Stupidity always preserves beauty, it keeps away the wrinkles, it is the divine cosmetic which preserves our idols from the
gnawings of thought which we must suffer, miserable
scholars that we are.
There are
those who begrudge their mistress's extravagance. These are the misers, republicans ignorant of
the first principles of political economy.
The vices of a great nation are its greatest wealth.
There are
others, the sedate, the reasonable, moderate deists, followers of the middle
path in dogma, who are furious when their wives become devout. Oh! the fumblers,
who will never learn to play any instrument!
Oh, the thrice-foolish ones, who do not perceive that the most adorable
form religion can take - is that of their wife!

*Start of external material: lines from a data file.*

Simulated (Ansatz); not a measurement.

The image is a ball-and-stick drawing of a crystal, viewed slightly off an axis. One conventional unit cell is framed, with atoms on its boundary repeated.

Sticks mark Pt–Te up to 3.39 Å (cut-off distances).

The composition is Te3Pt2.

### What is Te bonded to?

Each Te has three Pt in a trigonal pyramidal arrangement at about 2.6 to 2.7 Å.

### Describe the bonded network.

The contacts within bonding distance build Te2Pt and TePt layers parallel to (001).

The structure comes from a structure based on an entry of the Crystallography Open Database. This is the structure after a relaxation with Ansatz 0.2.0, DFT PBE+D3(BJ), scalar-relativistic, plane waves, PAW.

A husband to be converted, what a delicious apple! The beautiful fruit forbidden like some huge
impiety - on a stormy winter night, in a corner by the fire, with wine and
truffles - mute hymn of domestic bliss, victory over harsh Nature, who seems
herself to be blaspheming the gods!
I should
not have finished so soon had I wished to enumerate all the beautiful and noble
aspects of what is called vice and moral ugliness, but there is one problem
which often presents itself to men of feeling and understanding, a problem as
vexed and painful as a tragic drama; it is when they are caught between the
hereditary moral impulse implanted by their parents and the tyrannical desire
for a woman whom they ought to despise.
Numerous and ignoble infidelities, habits which betray their evil
haunts, shameful secrets unseasonably laid bare, inspire you with horror for
your idol, and it sometimes comes to pass that your joy makes you shudder. Here you are much embarrassed in your
platonic reasonings.
Virtue and Pride cry: Fly from her.
Nature speaks in your ear: wither can I fly? These are terrible alternatives, in face of
which even the strongest souls reveal the insufficiency of all our philosophic
education. The more cunning, seeing themselves constrained by nature to play the eternal drama
of Manon Lescaut and Leone Leoni, make their retreat, saying that contempt goes well
with love. I am going to give you a very
simple formula which will not only save you from these shameful
self-justifications but will make it possible for you even to leave your idol undisfigured, without injury to your crystallization.
[We know that all our readers have read their Stendhal.]
We will
suppose that the heroine of your heart has abused the fas
and nefas and is come to the limits of
perdition, after having - final infidelity! supreme
torture! - tried the power of her charms upon her gaolers and executioners. [Also 'L'ane Mort'.]
Are you
going to abjure your ideal so lightly, or, if nature throws you, faithful and
weeping, into the arms of this pale victim of the guillotine, will you say,
with the mortified accents of resignation: Contempt and Love are
cousins-germane? Not
at all. These are the paradoxes
of a timid nature and a clouded intelligence.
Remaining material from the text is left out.